Amazon Redshift

DataCater can stream all data change events processed by a data pipeline to the data warehouse Amazon Redshift.


Requirements

Please make sure that you have created an user in Redshift, which can insert data into the used Redshift table.


Configuration

This sink connector supports the following configuration options:

Redshift endpoint

The endpoint of the Redshift database, as provided in the AWS console. Typically in the format [cluster_id].[zone].redshift.amazonaws.com:[port]/[database_name].

Username

The name of the Redshift user.

Password

The password of the Redshift user.

Schema name

The name of the Redshift schema.

Table name

The name of the Redshift table. You may retrieve the list of tables available in the given Redshift database and schema by clicking on Fetch table names.


Data Types

When retrieving the schema of the Redshift table, DataCater performs the following mapping between Redshifts's data types and DataCater's data types:

Redshift data type DataCater data type
BIGINT Long
BOOL Boolean
BOOLEAN Boolean
BPCHAR Boolean
CHAR String
CHARACTER String
CHARACTER VARYING String
DATE Date
DECIMAL Double
DOUBLE PRECISION Double
FLOAT Float
FLOAT4 Float
FLOAT8 Float
GEOMETRY String
INTEGER Int
INT Int
INT2 Int
INT4 Int
INT8 Int
NCHAR String
NUMERIC Double
NVARCHAR String
REAL Float
SMALLINT Int
TEXT String
TIME Time
TIMETZ String
TIME WITH TIME ZONE String
TIMESTAMP Timestamp
TIMESTAMP WITHOUT TIME ZONE Timestamp
TIMESTAMPTZ String
TIMESTAMP WITH TIME ZONE String
VARCHAR String

Change Events

DataCater uses Amazon Redshift in append-only mode and streams all types of change events, i.e., insertions, updates, and deletions, as separate records.
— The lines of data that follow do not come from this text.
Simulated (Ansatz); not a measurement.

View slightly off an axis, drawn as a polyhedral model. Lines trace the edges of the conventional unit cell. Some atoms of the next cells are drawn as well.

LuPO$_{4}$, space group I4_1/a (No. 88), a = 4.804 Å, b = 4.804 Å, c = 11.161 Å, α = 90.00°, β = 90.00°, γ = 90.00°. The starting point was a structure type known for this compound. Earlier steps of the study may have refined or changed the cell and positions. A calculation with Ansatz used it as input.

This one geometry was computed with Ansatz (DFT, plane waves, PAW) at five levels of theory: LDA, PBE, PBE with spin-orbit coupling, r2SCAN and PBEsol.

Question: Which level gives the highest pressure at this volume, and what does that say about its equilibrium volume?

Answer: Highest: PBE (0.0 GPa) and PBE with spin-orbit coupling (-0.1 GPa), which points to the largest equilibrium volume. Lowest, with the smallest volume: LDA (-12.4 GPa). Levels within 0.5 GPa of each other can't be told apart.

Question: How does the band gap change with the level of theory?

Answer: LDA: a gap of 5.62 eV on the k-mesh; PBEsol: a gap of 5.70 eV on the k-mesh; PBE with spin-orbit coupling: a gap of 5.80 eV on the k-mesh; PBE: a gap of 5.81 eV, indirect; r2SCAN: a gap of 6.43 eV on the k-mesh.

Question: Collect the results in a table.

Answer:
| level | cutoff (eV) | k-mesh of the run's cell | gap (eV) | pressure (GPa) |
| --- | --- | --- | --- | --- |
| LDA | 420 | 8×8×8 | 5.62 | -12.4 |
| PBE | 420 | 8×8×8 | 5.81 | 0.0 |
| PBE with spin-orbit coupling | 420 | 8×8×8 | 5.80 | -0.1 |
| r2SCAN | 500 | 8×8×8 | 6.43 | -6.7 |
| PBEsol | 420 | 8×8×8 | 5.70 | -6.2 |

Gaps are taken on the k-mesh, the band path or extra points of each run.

Each event processed by a pipeline produces a new row in Redshift, resembling a change log of the data source. Let's assume that you stream data from a MySQL table (data source) to a Redshift table (data sink). When you INSERT a new row in MySQL, perform two UPDATEs on the row, and eventually DELETE the row from MySQL, DataCater will create four rows in Redshift, one for each state of the row.

INSERTs and UPDATEs extract the full row state from the data source, process it with your data pipeline and insert the processed row into the Redshift table. DELETIONS are implemented similarly, except that they cause the insertion of a row with all columns set to NULL except the Redshift column filled with the primary key of the data source.

While change logs of data sources may be useful for some use cases, you often want to get the current state of a data set. When mapping the schema of the data pipeline to the schema of the Redshift table, DataCater allows to fill timestamp columns of the Redshift table with the processing time of the change events. Processing times are not only available for insertions and updates, but also for deletions, which have all columns set to NULL except the Redshift column filled with the primary key of the data source and the timestamp column(s) filled with the processing time of the change event.

This approach allows you to define a view on the Redshift table, which groups all rows by the primary key and, for each row, picks the most recent state based on the timestamp column filled with the processing time of the change event.